I have a dataframe:
frequencies <- data.frame(row.names = c("a", "b", "c")
,response = c(10, 7, 4)
,no_response = c(12, 12, 7))
> frequencies
response no_response
a 10 12
b 7 12
c 4 7
I would like to perform Fisher's exact test, comparing each row to the sum of observations from this experiment (i.e. to the frequencies observed for the whole experiment - I want to know whether frequencies observed in any of the a/b/c data subsets are different from those observed for the whole dataset).
To do it "manually", I count how many observations I have in each column:
total <- colSums(frequencies) %>%
t() %>%
as.data.frame() %>%
`rownames<-`("total")
> total
response no_response
total 21 31
I then run fisher.test()
(from which I only need the p value), comparing each column to total[1,]

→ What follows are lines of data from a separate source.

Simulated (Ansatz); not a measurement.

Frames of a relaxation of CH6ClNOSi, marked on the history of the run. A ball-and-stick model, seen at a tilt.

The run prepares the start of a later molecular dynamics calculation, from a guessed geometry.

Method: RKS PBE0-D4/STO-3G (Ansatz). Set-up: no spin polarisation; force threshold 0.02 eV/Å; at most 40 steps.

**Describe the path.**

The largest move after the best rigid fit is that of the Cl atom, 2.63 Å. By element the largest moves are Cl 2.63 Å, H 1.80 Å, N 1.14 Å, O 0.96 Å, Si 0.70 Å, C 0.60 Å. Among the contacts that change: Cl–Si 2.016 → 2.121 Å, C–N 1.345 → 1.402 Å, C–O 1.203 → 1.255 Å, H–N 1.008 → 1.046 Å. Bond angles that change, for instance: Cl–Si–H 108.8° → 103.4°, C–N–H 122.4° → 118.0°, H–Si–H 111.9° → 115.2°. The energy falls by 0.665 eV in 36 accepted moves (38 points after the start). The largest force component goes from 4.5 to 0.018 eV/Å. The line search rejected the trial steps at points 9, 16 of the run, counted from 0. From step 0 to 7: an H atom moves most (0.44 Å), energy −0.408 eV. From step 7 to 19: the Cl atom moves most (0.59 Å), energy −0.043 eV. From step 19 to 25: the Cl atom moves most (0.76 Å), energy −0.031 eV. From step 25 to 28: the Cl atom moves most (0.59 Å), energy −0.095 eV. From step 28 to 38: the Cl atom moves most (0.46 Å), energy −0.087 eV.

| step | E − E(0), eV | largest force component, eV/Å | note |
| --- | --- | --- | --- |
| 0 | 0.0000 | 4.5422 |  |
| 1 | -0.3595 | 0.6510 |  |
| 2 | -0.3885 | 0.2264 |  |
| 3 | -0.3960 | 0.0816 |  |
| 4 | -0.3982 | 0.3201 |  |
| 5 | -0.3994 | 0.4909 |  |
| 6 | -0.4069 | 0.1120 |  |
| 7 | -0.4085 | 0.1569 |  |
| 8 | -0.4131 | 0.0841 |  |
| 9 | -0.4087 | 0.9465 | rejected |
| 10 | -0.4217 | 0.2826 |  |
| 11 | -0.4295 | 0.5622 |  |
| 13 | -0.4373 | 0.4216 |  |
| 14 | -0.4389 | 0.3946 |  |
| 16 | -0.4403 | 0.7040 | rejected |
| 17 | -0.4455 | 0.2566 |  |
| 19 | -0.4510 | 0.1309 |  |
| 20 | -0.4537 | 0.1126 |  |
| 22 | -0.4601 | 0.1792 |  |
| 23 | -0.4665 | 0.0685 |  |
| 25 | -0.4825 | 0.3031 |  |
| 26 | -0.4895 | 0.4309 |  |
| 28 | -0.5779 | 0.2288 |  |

ap <- fisher.test(rbind(total[1,], frequencies[1,]))$p.value
bp <- fisher.test(rbind(total[1,], frequencies[2,]))$p.value
and so on.
There must be a neater way. In the final output, I would like to have a column in the frequencies
dataframe that contains the p values, looking like this:
response no_response pval
a 10 12 0.8
b 7 12 1
c 4 7 1
I added a purrr
tag, because I feel I should be using map
here but I don't know how to go about it.
CodePudding user response:
You can try something simple like this with dplyr:
library(dplyr)
total <- frequencies %>%
summarise(across(everything(), sum))
frequencies %>%
rowwise() %>%
mutate(pval = stats::fisher.test(rbind(total, c(response, no_response)))$p.value) %>%
ungroup()
CodePudding user response:
base:
using a for loop ::
frequencies$p.value<-0
for(i in 1:nrow(frequencies)){
frequencies$p.value[i]<- fisher.test(rbind(total[1,], frequencies[i,1:2]))$p.value
}
or using apply::
rbindtest <- function(x) {
fisher.test(rbind(total[1,], x))$p.value
}
frequencies$p.value<-apply(frequencies, 1, rbindtest)